(Illustration by Chad Hagen)
What Nonprofits Are Facing
ARTICLE: How Will Your Nonprofit Survive?
Southland Development Authority CEO Bo Kemp’s Viewpoint essay from the Winter 2026 issue suggested innovation strategies that nonprofit organizations might pursue in response to the steep financial challenges, policy threats, and overwhelming uncertainty they face.
- “This really put words to what so many nonprofits are feeling right now,” wrote Sarah Dunlap. “The uncertainty is just as challenging as the funding itself. I appreciate the reminder that survival can’t come from cutting alone—it has to come from innovation, collaboration, and building real financial resilience.”
- “Definitely hits close to home. That uncertainty alone can shut good orgs down,” said Keisha Thompson.
- Another commenter, Marcus Lee, reiterated the need for leaders to be proactive: “To keep serving communities, organizations will need to think like builders: Innovate, form real partnerships, and strengthen their financial foundations.”
- “I appreciate the emphasis on innovation, and courage feels especially important right now,” said Michelle Joy Morales-Villena. “This moment calls for rethinking sustainability without losing sight of mission.”
- On LinkedIn, Kemp added, “I hope that I am wrong in my prediction of the turmoil for nonprofits and small foundations this year, but early evidence doesn’t suggest that I am.”
A New Lens on Data
SERIES: Transforming Data for Equity and Justice
This ongoing series of articles, sponsored by the de Beaumont Foundation and the Robert Wood Johnson Foundation, explores how “data is frequently leveraged as a tool of oppression” and calls for “shift[ing] power, resources, and governance to communities.”
- “Much of public health still privileges institutional datasets over lived experience, even though communities have been naming the gaps, biases, and blind spots for years,” commented Rahma Diallo.
- “One of the easiest ways to lose trust quickly is to treat data collection as a one-dimensional, extractive exercise,” wrote Headwind Partners on LinkedIn.
- “What feels significant about this new series to me is the emphasis on widening the lens,” added Orenda L. Warren Malbrough. “This direction creates more space for community-generated evidence and lived-experience insights that deepen traditional data systems.”
Is Impact Investing a Thing?
ARTICLE: There Is No Such Thing as Impact Investing
Mulago Foundation CEO Kevin Starr set off an intense and wide-ranging debate with this provocation, writing that real-world change requires concessions that most impact investors are not willing to make and that truly concessionary investing should be thought of as philanthropy, rather than something in-between.
- “We’ve lived this contradiction on the ground,” Fayaz Ahmad Dar commented. “If money isn’t willing to accept lower returns, longer timelines, or real risk—especially in fragile contexts—it isn’t additional.”

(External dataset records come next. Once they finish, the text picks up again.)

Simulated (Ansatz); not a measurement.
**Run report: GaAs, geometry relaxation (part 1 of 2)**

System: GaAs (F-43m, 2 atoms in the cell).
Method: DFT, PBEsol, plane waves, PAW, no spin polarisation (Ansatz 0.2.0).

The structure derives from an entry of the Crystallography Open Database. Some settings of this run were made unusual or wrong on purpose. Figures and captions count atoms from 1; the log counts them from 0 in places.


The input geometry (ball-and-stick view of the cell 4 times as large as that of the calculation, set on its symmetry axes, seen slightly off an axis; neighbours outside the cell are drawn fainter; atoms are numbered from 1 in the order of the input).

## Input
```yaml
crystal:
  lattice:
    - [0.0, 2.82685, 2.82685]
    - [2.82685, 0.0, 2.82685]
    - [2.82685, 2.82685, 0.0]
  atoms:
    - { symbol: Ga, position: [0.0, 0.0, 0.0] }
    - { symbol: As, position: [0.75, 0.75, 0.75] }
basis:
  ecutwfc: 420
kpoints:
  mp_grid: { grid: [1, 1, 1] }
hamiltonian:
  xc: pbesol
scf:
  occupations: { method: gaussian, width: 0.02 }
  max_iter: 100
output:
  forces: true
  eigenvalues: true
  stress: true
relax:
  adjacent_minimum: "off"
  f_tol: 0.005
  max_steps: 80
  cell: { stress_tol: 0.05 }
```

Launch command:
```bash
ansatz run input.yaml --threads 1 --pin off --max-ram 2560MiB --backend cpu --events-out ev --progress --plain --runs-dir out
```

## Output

- Another reader, Yara Aboelwaffa, wrote, “Impact investment got trendy and over the years … the terms ‘impact’ and ‘investment’ have been used so much out of context that their initial definitions have lost all meaning.”
- Meanwhile, Kusi Hornberger articulated a common response to Starr’s philanthropy versus commercial binary in his LinkedIn reply: “The most important questions and insightful answers often sit in the gray areas. It is in this space of nuance and trade-offs that we find the flexibility to solve complex problems. By forcing all capital into two buckets, we risk discarding the very tools we need to build a better world.”
- Caitlin Reimers Brumme agreed that “language matters” while cautioning that “collapsing the messy middle into ‘philanthropy’ may simplify the story for capital providers, but it introduces real signaling risk for startups.”